Pentecostal Church Lures Latin Americans Away From Catholicism (2)
0 Comments Published by LeBlues on Monday, March 5, 2007 at 7:19 AM.
Rap-metal rhythms resound from a church hall with a corrugated iron roof in the barrio Villa Reconciliación, an impoverished district in the Nicaraguan capital of Managua. A young man is standing at the keyboards, rapping staccato about his brother's death. A long-sleeved shirt hides his tattoos.
Geovany Rodríguez's body is a mass of martial tattoos and scars from knife wounds. The head of a drooling dog on the 29-year-old's bicep testifies to his membership in Los Perros. "The Dogs" -- some 60 teens and young men -- have established a reign of terror in the slums of the Nicaraguan capital. Until six years ago, Geovany was one of the gang's leaders.
He smoked marijuana and snorted cocaine, financing his drug habit and weapons arsenal by robbing buses and stores. He was arrested four times and spent several years in prison. His brother was shot dead by a rival gang, allegedly to avenge the murder of one of its members.
Geovany says he has never killed anyone, but he avoids eye contact as he says it. He's uncomfortable talking about his past. "My life was at a dead end," he says. "I felt empty inside." A preacher from the Pentecostal community Luz del Mundo ("Light of the World") approached the young gangster on the street, took him to a church service and let him sing at the keyboards. Geovany says he sensed a "supernatural power" at that moment.
Now he is a church regular. The preachers have taken him under their wing, employing him to do odd jobs and helping him to develop his musical ability. He has kicked drugs and booze.
During the service, he plays religious rap music. The lyrics describe his conversion to a creyente, as the born-again Christians are called. One day he hopes to become a professional musician.
Like all Pentecostal communities, Luz del Mundo exercises strict control over its members. Six times a week, Pastor Wilmer Espinosa calls the youths to church for services. Whoever doesn't show up gets hunted down at home. "The community exerts more pressure on the individual than the Catholic Church does," says Novaes. People going through personal crises can count on the support system in their congregations.

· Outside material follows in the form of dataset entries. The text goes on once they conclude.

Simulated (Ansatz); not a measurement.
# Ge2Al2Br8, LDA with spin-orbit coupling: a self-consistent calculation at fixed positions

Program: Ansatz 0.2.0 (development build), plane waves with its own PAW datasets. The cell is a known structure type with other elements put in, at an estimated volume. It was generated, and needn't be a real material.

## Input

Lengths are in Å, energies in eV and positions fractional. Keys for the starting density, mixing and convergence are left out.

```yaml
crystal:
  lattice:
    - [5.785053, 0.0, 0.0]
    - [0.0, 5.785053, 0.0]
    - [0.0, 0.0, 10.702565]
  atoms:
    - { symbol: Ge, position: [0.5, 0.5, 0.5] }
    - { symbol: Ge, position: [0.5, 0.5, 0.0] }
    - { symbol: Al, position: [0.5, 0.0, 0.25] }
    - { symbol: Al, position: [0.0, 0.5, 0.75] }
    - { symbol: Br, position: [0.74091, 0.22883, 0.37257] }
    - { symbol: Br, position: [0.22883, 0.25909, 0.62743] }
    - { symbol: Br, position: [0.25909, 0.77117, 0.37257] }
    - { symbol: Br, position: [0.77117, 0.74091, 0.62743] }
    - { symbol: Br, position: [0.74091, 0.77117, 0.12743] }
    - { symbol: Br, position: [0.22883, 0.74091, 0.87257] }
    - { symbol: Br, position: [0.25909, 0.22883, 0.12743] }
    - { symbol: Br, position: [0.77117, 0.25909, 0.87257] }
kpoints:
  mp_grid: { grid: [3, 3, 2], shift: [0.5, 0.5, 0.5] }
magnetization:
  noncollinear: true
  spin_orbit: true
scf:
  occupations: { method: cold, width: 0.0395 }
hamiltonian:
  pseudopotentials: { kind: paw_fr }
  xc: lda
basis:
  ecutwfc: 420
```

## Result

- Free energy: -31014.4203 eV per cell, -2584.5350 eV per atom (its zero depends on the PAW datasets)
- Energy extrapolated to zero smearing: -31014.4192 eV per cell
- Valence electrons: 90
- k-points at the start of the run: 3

Luz del Mundo is one of Latin America's largest Pentecostal communities. It is headquartered in Venezuela, but has branches across the entire region. Its leader, Jaime Banks Puertas, a former officer in Venezuela's armed forces, operates radio stations and produces TV shows. He also deploys the Internet as a missionizing tool.
The days of US-led Latin American Pentecostal churches are gone; the influence of fundamentalist born-again Christians has waned. Today's missionaries hail from Brazil, Venezuela and Puerto Rico.
The Brazilians, in particular, currently dominate the Pentecostal market. The Igreja Universal do Reino de Deus ("Universal Church of the Kingdom of God") under the controversial "Bishop" Edir Macedo, and the evangelical poor people's church Assembléia de Deus ("Community of God") maintain branches in Lisbon, London, Berlin and Moscow. In Latin America, Africa and eastern Europe, tens of thousands flock to church services held by Brazilian preachers. Edir Macedo effortlessly filled the Maracanã soccer stadium in Rio de Janeiro with 200,000 followers.
Macedo is locked in a bitter struggle with his arch-rival, Assembléia de Deus, Brazil's largest Pentecostal community. Both churches live off the dízimo, or tithe system, in which pastors twist arms after each culto, pressuring parishioners to cough up cash.
The pastor of Assembléia de Deus brandishes the collection plate during the service in Botafogo, a district of Rio: "If you're able, give 50 reals (€19)!" Helpers rove through the pews, gathering donations. "If you don't have 50 reals, give 20 or 30, or 10 or five!" Nobody wants to look stingy; even the most destitute chip in a real or two.
After the service, Macedo races to his car and on to the next branch. A pastor's job pays well: A recent want ad offered 3,500 reals (€1,300) per month, plus a "company" car. In Brazil, churches are granted special tax exemptions -- raising the incentive for prospective preachers.
Once a lottery ticket salesman in Rio, Macedo is now a multimillionaire with assets including villas in the United States, a yacht and a private plane. His gargantuan churches seat tens of thousands of believers, and their gaudy mishmash of marble and glass has come to dominate the architectural landscape of suburban Brazil.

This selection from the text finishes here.